Introducing SPF: An Assessment for Choosing Software by Fit

The recurring decision this method was built for is mundane to state and surprisingly hard to settle: given a need, what software should we adopt to meet it, and in what order relative to everything else on the roadmap? The instance that prompted it was a sequencing question — whether to put declarative configuration of our database environment ahead of building pipeline orchestration. Both were defensible. What was missing wasn't an opinion; it was an honest way to score the choice, so the answer rested on something more durable than whoever argued longest.

The instrument most teams reach for is an automation maturity ladder: manual at the bottom, scripted above it, declarative above that, autonomous at the top, with an implied instruction to climb. The trouble is that the ladder encodes a claim that doesn't survive scrutiny — that more automation is always better. It isn't. Over-automating a problem is a real and expensive failure mode, and a ladder is structurally incapable of seeing it, because it only measures height.

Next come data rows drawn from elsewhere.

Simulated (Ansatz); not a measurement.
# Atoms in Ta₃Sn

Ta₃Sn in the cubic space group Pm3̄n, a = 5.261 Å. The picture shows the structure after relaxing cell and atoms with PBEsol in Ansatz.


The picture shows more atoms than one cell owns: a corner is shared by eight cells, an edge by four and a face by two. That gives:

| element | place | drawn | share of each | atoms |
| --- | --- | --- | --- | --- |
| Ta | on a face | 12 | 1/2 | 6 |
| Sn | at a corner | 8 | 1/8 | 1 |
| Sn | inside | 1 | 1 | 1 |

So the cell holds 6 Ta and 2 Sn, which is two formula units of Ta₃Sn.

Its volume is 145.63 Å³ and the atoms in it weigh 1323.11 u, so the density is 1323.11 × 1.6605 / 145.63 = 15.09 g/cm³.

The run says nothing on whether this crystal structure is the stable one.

So the intention behind SPF was narrow and practical: a way to choose software that is matched to what a need actually requires, and that treats over-engineering as the failure it is. That intention has good precedent. The levels-of-automation literature has long framed its central question not as how high can we go but as which functions should be automated and to what extent — an explicitly bidirectional question (Parasuraman, Sheridan and Wickens, 2000). SPF takes that same posture and points it at software selection.

What SPF is

SPF assesses a need, and the candidate solutions that could meet it, and produces a recommendation you can defend rather than merely assert. The name is the method — it makes you look at three things:

Stack — where in your architecture the need lives.
Paradigm — how a candidate solution works, from manual to autonomous.
Fit — how closely a solution sits to what the need actually requires.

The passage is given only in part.